HPE Alletra X10000 redefines scale-out hardware

Analysis: The Alletra MP X10000 object storage system from HPE is representative of a new class of scale-out storage hardware with a disaggregated shared everything (DASE) architecture pioneered by VAST Data. Dimitris Krekoukias, a Global Technology and Strategy Architect at HPE, has written a blog cataloging its main features and explaining why they were included in its design.

He lists RDMA and GPUDirect for S3, Data Service Partitions, key-value store underpinnings, single bucket speed, balanced read and write speed for high-throughput and small transactions, small write buffering, and more.

It is built with HPE technology, not OEM’d software or licensed hardware, and is constructed from ProLiant-based storage server controller nodes and separate all-flash storage or capacity nodes, hooked up across an NVMe internal fabric and existing in a global namespace. The containerized OS provides object storage in its initial incarnation, but could support other protocols on top of its base log-structured key-value store. Additional protocol layers could be added.

Krekoukias says: “These protocol layers are optimized for the semantics of a specific protocol, treating each as a first-class citizen. This allows X10000 to take advantage of the strengths of each protocol, without inheriting the downsides of a second protocol or running protocols on top of each other (like Object on top of File or vice versa).”

HPE needed the system to provide fast access to object data using RDMA (remote direct memory access) and Nvidia’s GPUDirect for S3 protocol to provide direct storage drive access to GPU servers. Krekoukias writes: “This technology will both greatly improve performance versus TCP and significantly reduce CPU demands, allowing you to get a lot more out of your infrastructure – and eliminate NAS bottlenecks from GPUDirect pipelines.” 

HPE Alletra Storage MP X10000 architecture

He claims: “Extreme resiliency and data integrity are ensured with Triple+ Erasure Coding and Cascade Multistage Checksums (an evolution of the protection first seen in Nimble and then Alletra 5000 and 6000).” The write buffer is in the SSDs and not NVRAM, “eliminating the HA pair restriction.” There’s more about this here.

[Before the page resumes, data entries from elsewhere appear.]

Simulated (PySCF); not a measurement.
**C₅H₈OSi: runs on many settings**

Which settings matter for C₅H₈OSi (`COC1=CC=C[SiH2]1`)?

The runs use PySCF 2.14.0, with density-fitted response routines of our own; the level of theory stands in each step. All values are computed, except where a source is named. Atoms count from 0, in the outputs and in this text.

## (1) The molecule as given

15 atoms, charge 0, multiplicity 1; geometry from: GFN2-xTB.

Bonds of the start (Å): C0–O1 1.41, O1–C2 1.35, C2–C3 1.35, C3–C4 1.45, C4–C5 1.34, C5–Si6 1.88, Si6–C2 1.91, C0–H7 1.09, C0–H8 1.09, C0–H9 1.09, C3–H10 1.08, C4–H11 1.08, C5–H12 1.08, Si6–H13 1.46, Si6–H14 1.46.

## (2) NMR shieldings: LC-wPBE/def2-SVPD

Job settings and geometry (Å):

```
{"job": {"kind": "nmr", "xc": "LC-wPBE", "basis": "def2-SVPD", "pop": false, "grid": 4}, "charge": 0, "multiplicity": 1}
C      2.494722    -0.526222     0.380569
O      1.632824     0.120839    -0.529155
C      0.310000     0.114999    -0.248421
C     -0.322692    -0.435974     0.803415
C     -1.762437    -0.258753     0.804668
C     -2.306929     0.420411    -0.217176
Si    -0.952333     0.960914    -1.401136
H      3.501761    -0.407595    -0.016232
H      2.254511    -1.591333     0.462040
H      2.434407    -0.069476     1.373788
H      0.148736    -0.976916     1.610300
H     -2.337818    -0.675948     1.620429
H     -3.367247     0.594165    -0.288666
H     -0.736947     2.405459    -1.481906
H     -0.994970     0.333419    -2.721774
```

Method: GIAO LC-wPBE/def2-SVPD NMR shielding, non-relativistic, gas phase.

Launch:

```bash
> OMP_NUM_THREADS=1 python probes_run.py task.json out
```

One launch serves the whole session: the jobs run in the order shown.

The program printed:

Each drive is partitioned into so-called small logical drives or disklets, as small as 1 GB, which are put in RAID groups. These can be confined to a JBOF (storage node) or span JBOFs to protect against failure. Incoming data is compressed and “good space efficiency is ensured by using 24-disklet RAID groups.”

Workloads are sliced up into Data Service Partitions (DSPs) and the DSP shards run on separate controller nodes. If one or more controller nodes are lost, the affected DSPs “just get nicely and evenly redistributed among the remaining controllers.” Disklet RAID slices are dynamically allocated to DSPs as needed.

Krekoukias points out: “Because all state is only persisted within JBOFs and nodes are completely stateless, this movement of DSPs takes a few seconds and there is no data movement involved … Since objects are distributed across DSPs based on a hash, performance is always load-balanced across the nodes of a cluster.” Compute and storage capacity can be scaled independently.

Apart from GPUDirect for S3, performance has been a huge focus in the system’s design. The blog tells us that “typical unstructured workloads such as analytics and data protection assume a single bucket or a small number of buckets per application unit such as a single warehouse or backup chain.” There is no need to have multiple small buckets to improve I/O performance because of the DSP shards concept.

He writes: “X10000’s ability to scale a single bucket linearly means individual applications benefit from X10000’s scale out ability just the same as a large number of applications or tenants.”

The X10000 has balanced performance, HPE says, as it “is designed to provide balanced read vs write performance, both for high throughput and small transactional operations. This means that for heavy write workloads, one does not need a massive cluster. This results in an optimized performance experience regardless of workload and provides the ability to reach performance targets without waste.”

The system’s “X10000’s log-structured Key-Value store is extent-based” and extents are variable-sized. An extent is a contiguous block of storage that holds multiple key-value pairs, thereby increasing access speed. Metadata and data accesses can also be adapted to application boundaries.

The “X10000’s write buffer and indexes are optimized for small objects. X10000 implements a write buffer to which a small PUT is first committed, before it is destaged to a log-structured store and metadata updates are merged into to a Fractal Index Tree for efficient updates.”

Small object writes (PUTs) “are committed to X10000’s write buffer prior to destaging them to the log-structured, erasure-code-protected store. The commit to a write buffer reduces the latency of small PUTs and reduces write amplification. The write buffer is stored on the same SSDs as the log-structured store and formed out of a collection of disklets.”

Krekoukias says: “An SSD-based write buffer can deliver the same high reliability and low latency as prior approaches such as NVDIMM, even for latency-sensitive structured data workloads.”

All these design points mean that small X10000 configurations, ones with only 192 TB of raw capacity and 3.84 TB SSDs, can get good performance and it is not necessary to scale up the cluster to achieve high performance.